By Guest blogger: Reed Wade <reed@typist.geek.nz>

I have no idea why I kept coming to the meetings. It seemed like a cool idea that I wanted to support even though I knew I’d have no real use for it–a co-working space in the suburbs with some sort of social good angle. But it was a good way to force myself out of the house to meet others in my community. So, I kept going to the meetings. I tried to help out in tiny ways and at least to not get in the way.

It was very clear I would never have a use for it. I was working 50+ hours a week at Weta Digital where, for data security and other reasons, you pretty well need to be in the office in order to work. There was a bit of work travel as well–not a lot of spare time. If I did leave Weta, I would pretty quickly switch to some other office style situation (that’s what I’ve always done) — so, definitely no plausible use for a co-working space.

Meanwhile, the persistence of Kathleen and Charmaine and rest of the team bore fruit. While I was distracted with other things suddenly SubUrban CoWorking came true and had an indoor space and desks and electricity and people and all the things.

Very cool. Still not useful to me but very cool to see that come together.

And then, quietly, something happened in me. I began considering a job switch. I seem to do this about every five years. When assessing my options and opportunities and desires, I was able to factor SubUrban into the mix. Having a place I could drop in, have a coffee and a gossip and get some typing or study done was enormously empowering. It allowed me to put a whole swath of concerns in the “not a worry” basket and focus on deciding what my next steps would be.

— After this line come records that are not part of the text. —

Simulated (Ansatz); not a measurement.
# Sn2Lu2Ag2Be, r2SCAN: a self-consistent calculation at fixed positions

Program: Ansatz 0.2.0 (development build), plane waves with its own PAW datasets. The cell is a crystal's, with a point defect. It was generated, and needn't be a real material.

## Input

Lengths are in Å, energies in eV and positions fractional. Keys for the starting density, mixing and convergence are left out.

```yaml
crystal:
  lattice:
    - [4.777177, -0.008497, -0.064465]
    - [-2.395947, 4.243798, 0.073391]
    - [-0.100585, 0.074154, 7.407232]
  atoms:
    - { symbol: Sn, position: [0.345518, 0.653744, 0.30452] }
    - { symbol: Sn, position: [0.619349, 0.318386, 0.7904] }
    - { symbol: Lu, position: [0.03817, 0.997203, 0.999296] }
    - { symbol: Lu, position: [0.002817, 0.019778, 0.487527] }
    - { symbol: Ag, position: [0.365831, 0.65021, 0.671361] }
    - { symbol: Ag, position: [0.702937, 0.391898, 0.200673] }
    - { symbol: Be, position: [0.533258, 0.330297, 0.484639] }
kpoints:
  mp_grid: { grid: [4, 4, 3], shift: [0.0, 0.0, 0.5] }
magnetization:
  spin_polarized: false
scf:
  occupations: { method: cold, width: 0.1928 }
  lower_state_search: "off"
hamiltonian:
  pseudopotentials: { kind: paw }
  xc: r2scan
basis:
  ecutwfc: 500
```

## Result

After a few months of turning things over I decided it was time to step away from Weta and take at least 6 months off to do unplanned things and learn new software dev skills. Then I’d probably drop into another standard software dev job.

It was only later that I noticed how enabling Sub Urban was in making that an easy decision. It’s worth noting I was quite happy at my job, it wasn’t a case of needing to get away from it. It was the pull to explore other options and refresh my self that motivated me. Having an in between place to land made that more doable.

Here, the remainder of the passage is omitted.